UPDATED 10:57 EDT / MAY 25 2018

BIG DATA

Toyota breaks data silos to go toe-to-toe with Uber and Co.

Do old incumbents really have a chance against nimble, zero-baggage startups? The automotive industry is a good place to dig out the answer to that question. Established giants like Ford Motor Co. and Toyota Motor Corp. are leveraging data compete against transportation service startups like Uber Technologies Inc.

The days when auto makers only had to worry about other auto makers outperforming them are long gone, according to Smail Haddad (pictured, right), senior information technology director of data governance, data delivery and architecture at Toyota Motor North America.
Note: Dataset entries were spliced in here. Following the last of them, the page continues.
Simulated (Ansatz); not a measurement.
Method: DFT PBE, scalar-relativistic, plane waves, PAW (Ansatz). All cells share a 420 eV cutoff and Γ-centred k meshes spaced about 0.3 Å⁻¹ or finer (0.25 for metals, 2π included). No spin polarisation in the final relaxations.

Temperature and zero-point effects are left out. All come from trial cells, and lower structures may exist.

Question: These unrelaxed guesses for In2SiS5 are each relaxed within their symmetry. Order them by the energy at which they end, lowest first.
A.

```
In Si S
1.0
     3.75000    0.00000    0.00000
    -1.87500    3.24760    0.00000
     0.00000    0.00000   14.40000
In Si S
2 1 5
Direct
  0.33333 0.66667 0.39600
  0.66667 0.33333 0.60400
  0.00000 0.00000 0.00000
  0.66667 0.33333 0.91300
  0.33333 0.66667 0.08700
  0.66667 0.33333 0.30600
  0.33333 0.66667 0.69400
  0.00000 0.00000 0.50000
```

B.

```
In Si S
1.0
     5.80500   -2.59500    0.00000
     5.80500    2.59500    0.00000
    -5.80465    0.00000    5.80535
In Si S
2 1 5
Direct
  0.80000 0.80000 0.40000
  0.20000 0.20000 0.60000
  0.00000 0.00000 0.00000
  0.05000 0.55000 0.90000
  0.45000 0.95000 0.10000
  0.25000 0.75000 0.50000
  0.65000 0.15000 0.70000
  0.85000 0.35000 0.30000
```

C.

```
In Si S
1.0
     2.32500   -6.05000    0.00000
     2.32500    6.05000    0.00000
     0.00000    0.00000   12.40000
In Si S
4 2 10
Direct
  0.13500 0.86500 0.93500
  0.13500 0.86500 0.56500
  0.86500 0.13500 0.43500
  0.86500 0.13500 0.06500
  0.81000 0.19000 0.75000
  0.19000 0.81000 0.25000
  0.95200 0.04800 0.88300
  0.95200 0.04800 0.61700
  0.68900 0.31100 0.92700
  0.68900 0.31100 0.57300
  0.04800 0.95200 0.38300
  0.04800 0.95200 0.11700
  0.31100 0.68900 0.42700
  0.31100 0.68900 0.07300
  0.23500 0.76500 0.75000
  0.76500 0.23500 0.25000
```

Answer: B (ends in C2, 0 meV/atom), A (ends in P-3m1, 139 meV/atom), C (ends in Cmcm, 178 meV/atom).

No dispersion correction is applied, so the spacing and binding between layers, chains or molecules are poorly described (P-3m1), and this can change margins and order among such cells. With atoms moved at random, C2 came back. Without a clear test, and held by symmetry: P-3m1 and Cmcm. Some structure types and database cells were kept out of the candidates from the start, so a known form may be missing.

“Our new competition is all the technology companies — the Google, the Apple, the Amazon,” Haddad said. Luckily, Toyota — and many incumbent companies across industries — already owns tons of data from its decades in business. The company is breaking it out of silos to gain a competitive advantage in consumer experience, operations and other areas.

Haddad and Jitesh Ghai (pictured, left), senior vice president and general manager of data quality, security and governance at Informatica LLC, spoke with John Furrier (@furrier) and Peter Burris (@plburris), co-hosts of theCUBE, SiliconANGLE Media’s mobile livestreaming studio, at the Informatica World event in Las Vegas. They discussed how data cataloging can prevent system-overload from unsiloed data. (* Disclosure below.)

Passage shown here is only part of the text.